« 1821 »

In June 1821, the Arkansas Territorial Legislature moved its seat of government from Arkansas Post to Little Rock. Printer William E. Woodruff followed in the fall. He printed his final Arkansas Post edition of The Arkansas Gazette on Nov. 24 and headed north, hauling his printing press across frozen prairie.

In Arkansas Gazette: The Early Years (1819-1866), Margaret Ross estimates he reached the new capital between Dec. 4 and 11 carrying only enough paper to print two of his usually four-page issues.

Low water followed by a harsh winter had blocked his October paper shipment; and rivers froze so he wasn’t able to obtain more paper at Little Rock until February 1822. He stretched his supply by printing on half sheets and using his smallest type.

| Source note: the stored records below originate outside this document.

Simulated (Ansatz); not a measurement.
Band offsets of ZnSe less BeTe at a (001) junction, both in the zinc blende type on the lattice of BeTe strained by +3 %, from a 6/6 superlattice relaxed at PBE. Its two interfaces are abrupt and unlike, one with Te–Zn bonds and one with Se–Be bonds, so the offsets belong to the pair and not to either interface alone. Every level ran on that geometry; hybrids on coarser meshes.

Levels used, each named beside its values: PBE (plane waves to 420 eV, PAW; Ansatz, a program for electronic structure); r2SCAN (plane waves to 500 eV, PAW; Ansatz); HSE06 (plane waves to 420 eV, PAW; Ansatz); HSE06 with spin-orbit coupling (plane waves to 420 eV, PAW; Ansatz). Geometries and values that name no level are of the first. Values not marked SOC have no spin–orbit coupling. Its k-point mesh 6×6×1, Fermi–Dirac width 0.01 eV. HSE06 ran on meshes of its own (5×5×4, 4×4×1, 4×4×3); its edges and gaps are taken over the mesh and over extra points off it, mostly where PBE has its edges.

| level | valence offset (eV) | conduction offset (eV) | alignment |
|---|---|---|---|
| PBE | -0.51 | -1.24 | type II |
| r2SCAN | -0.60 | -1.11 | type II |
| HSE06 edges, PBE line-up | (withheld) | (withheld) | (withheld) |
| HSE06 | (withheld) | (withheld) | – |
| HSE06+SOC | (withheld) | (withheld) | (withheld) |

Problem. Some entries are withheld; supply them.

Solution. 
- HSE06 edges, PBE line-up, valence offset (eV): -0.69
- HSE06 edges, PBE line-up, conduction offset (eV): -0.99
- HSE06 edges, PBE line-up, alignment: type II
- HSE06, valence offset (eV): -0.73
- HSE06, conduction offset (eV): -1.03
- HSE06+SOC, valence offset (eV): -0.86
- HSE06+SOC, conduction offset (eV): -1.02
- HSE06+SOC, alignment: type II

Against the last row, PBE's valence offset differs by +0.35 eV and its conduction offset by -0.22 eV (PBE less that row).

And so the Dec. 29, 1821, issue of the Gazette — the first printed in Little Rock — was only a two-page edition, printed on one-half sheet of paper.

His partnership with Robert Briggs had ended amicably at Arkansas Post in May; he had delivered on a commission from the Legislature for a book of laws governing the territory; and so the nameplate on Page 1 of his first Little Rock Gazette proclaimed: “By William E. Woodruff, Printer to the Territory and Publisher of the Laws of the United States, by Authority.”